Maxine Waters Is a Corrupt House Committee Chairman
The California Democrat has a sordid history when it comes to the subject now under her control.
California Democrat Rep. Maxine Waters has been a leftist mainstay in Congress since 1991. The 80-year-old big government advocating, bitterly partisan race baiter has led the calls to impeach President Donald Trump, harass Cabinet members in public, and basically pour vitriol on anyone and everyone who doesn’t follow socialist dogma. She is unapologetic about her caustic rhetoric, she is out to hurt political opponents — and she is now in charge of the House Financial Services Committee.
The big news on the street right now is that socialist pop star of the moment Alexandria Ocasio-Cortez will be joining the Financial Services Committee. She has called for the breakup of the nation’s largest banks and “taxing Wall Street to support tuition-free public universities and trade schools.” Ocasio-Cortez will fit right in with Waters.
We know all about the leftist freshman and her ambitious plans to remake America in the failed socialist tradition. She is the “new face of the Democratic Party,” after all. But people may need a refresher on Maxine Waters.
Waters has been part of the Financial Services Committee since being elected to Congress, and she has been a ranking member or chair of all its subcommittees at one time or another. She is the first woman to chair the committee.
A puff piece by the lefty news site Vox laid out the Waters agenda for this session, and rest assured, she’s looking to return to the bad old days of the Barack Obama years. This includes shoring up the Consumer Financial Protection Board and other Dodd-Frank creations, and of course going after Trump and other Republicans with all sorts of investigations into whatever she can conjure up.
The media would rather forget, but let us all remember that Waters was under investigative scrutiny herself back in 2010. She was accused of violating House ethics rules when she put together a meeting between Treasury Department officials and executives of a bank in which her husband was an investor and a former board member.
Boston-based OneUnited was supposed to be a “community bank” that aided minorities, but it had been flagged by several oversight agencies as an unsatisfactory lender that wasn’t doing a whole lot of community investing or lending. It was heavily leveraged in Fannie Mae and Freddie Mac, and when both loan entities went into government conservatorship, OneUnited was nearly wiped out. The bank later received a $12 million bailout through the TARP program.
Waters was hit with three counts of violating House ethics rules for not disclosing her personal connection to the bank through her husband. She immediately went on the attack, claiming the investigation was racially motivated. She vowed a loud public fight. The House Ethics Committee eventually blinked, and charges against Waters were dropped in 2012 — by a GOP House.
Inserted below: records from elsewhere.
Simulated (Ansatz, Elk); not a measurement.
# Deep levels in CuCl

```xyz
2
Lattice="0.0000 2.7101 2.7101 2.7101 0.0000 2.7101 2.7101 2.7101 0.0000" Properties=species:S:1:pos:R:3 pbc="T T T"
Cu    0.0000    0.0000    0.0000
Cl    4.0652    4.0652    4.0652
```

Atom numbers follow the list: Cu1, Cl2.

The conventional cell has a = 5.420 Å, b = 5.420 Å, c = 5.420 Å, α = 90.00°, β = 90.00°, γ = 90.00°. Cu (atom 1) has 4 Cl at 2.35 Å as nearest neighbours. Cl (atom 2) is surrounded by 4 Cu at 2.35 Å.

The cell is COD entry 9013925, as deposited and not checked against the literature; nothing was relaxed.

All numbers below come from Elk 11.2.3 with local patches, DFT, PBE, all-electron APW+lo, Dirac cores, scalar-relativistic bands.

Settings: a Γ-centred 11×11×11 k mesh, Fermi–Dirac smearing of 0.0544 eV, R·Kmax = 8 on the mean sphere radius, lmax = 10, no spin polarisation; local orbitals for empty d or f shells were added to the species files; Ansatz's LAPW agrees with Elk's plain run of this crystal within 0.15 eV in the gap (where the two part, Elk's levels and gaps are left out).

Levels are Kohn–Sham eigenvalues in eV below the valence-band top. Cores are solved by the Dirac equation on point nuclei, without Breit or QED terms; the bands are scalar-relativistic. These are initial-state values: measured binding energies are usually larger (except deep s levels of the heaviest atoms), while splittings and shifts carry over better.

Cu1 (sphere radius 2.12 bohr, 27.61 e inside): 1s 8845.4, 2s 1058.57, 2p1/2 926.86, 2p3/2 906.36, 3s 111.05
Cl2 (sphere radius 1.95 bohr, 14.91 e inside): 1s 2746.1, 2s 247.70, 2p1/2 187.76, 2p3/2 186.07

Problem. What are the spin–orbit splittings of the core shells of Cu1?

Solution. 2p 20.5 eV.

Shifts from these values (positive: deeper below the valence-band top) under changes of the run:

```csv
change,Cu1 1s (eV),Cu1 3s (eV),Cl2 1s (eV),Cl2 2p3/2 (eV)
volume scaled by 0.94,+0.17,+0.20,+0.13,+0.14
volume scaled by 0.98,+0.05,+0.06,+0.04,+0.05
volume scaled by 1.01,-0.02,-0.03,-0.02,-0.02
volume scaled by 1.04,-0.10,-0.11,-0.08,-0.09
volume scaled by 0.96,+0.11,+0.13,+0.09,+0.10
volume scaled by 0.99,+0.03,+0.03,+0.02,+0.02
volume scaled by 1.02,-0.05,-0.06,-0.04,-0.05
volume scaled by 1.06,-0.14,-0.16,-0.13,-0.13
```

Waters also vehemently denied taking campaign donations from Fannie Mae and Freddie Mac, agencies that she publicly stated were working just fine in 2004. Of course, that was not the case. When each blew up five years later, taxpayers were stuck bailing out everyone caught in the wake, including OneUnited, to cover bad bets made by people like Waters’s husband.
Maxine Waters has been named one of the most corrupt members of Congress by the nonpartisan Citizens for Responsibility and Ethics in Washington. She is not an honest person. She speaks a lot about helping minorities and protecting consumers from the banks, but somehow the only people who seem to cash in are those associated with Waters. Now that she is in a position of real power that could directly affect our economy, maybe we should devise a way to protect consumers from Maxine Waters.